By- ADAM KAYE
North County Times
Jan 11, 2008
ENCINITAS -- The e-mails arrive at City Hall by the thousands and city officials are examining which of them to keep and how to store them.
Earlier this week, the City Council agreed to appoint two of its members, Teresa Barth and James Bond, to a subcommittee to develop policies and procedures for e-mail. The committee will include the city manager, city clerk, city attorney and representatives from each city department.
Access to public records is protected by state law, but the proliferation of e-mail has outpaced legislation governing when to delete or preserve electronic records.
"We need to update our policy to reflect the constantly changing technology," Barth said. "You should always start with the assumption that all e-mails are public records, then determine what the exceptions are."
The city's record-retention policy sets a two-year limit to the keeping of printed records. An e-mail policy last revised in 2005 states e-mails must be stored if "keeping them is required by law."
The policy states e-mail is not a public record when a memo is intended for temporary use.
Employees must manage their own in-boxes and file memos in e-mail folders, on the city's computer network, or print and file the record where it belongs
Every day, the city's computer system automatically deletes e-mail that hasn't been filed and is more than 30 days old.
The random deletion of e-mail can be risky, a First Amendment expert said.
"There are certain, clear principles that need to be observed," said Peter Scheer of the California First Amendment Coalition. "If a communication to or from a government employee or a government official is about a government matter or government business, then it's a public record."
It's the content, not the means of transmission, that should determine whether something is a public record, he said.
If it is a public record, it must be retained in some way and made available to the public upon request.
Scheer said the disclosure requirement should extend to public officials who receive e-mails about public business on personal e-mail accounts. Those e-mails should be transferred to a city e-mail account and stored, he said.

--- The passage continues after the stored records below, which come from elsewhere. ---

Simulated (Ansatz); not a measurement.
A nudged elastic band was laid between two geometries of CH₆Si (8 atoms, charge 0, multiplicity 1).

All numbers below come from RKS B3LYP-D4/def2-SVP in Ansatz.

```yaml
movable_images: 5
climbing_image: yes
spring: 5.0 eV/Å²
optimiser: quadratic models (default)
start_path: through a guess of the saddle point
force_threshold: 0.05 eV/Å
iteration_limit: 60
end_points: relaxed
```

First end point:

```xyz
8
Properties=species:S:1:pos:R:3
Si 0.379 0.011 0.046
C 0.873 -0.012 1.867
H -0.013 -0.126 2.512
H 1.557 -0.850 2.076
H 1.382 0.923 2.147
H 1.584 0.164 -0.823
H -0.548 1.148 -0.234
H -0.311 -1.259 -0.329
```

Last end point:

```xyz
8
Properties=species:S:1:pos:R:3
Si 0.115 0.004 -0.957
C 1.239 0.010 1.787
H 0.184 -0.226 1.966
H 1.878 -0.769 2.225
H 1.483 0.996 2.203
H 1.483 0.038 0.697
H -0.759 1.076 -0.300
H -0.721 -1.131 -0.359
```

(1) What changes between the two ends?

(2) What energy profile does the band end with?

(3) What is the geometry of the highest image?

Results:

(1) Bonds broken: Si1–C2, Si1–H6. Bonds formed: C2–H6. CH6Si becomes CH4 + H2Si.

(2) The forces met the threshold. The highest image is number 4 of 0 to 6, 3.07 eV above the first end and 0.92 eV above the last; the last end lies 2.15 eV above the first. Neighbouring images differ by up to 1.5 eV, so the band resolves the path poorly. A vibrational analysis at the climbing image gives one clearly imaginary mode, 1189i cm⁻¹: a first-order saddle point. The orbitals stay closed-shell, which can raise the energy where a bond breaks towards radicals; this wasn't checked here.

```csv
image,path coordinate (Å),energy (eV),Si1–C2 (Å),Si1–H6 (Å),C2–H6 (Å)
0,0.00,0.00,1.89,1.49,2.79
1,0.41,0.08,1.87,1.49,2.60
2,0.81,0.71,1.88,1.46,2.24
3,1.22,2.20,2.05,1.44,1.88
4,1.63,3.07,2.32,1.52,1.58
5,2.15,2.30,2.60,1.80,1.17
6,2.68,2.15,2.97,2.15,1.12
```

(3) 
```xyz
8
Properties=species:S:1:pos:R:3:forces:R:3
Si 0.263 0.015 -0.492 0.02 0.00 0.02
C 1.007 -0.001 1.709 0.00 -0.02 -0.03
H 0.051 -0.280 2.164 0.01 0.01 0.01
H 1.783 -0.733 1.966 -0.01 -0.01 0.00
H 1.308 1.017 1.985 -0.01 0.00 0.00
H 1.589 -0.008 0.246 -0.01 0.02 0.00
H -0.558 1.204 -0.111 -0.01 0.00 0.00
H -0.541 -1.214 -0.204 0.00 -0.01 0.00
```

"If it were a (printed) letter written to the official at home about public business, it's a public record," Scheer said. "The method of transmission is irrelevant.
"Everything should be backed up and saved unless it's of a purely personal, private, family matter," he said.
The city's policy states that managers may look at any message in the e-mail system at any time but prohibits such review "to satisfy idle curiosity about the affairs of others."
E-mails may not be sent for profit-driven, religious or political motives. Crass or sexually suggestive e-mails are off-limits, and employees must sign a document acknowledging they understand all of this.
Bond said he would not want a city policy to extend beyond what the state and federal government require for e-mail retention. He added that specific information on requirements for e-mail storage and retention is hard to find.
Even with spam filters, Bond says he still receives junk e-mail "from people who want to enhance my sexual prowess and send me millions of dollars from Nigeria."
"I think we need to be thoughtful about what we keep and what we want to keep," he said.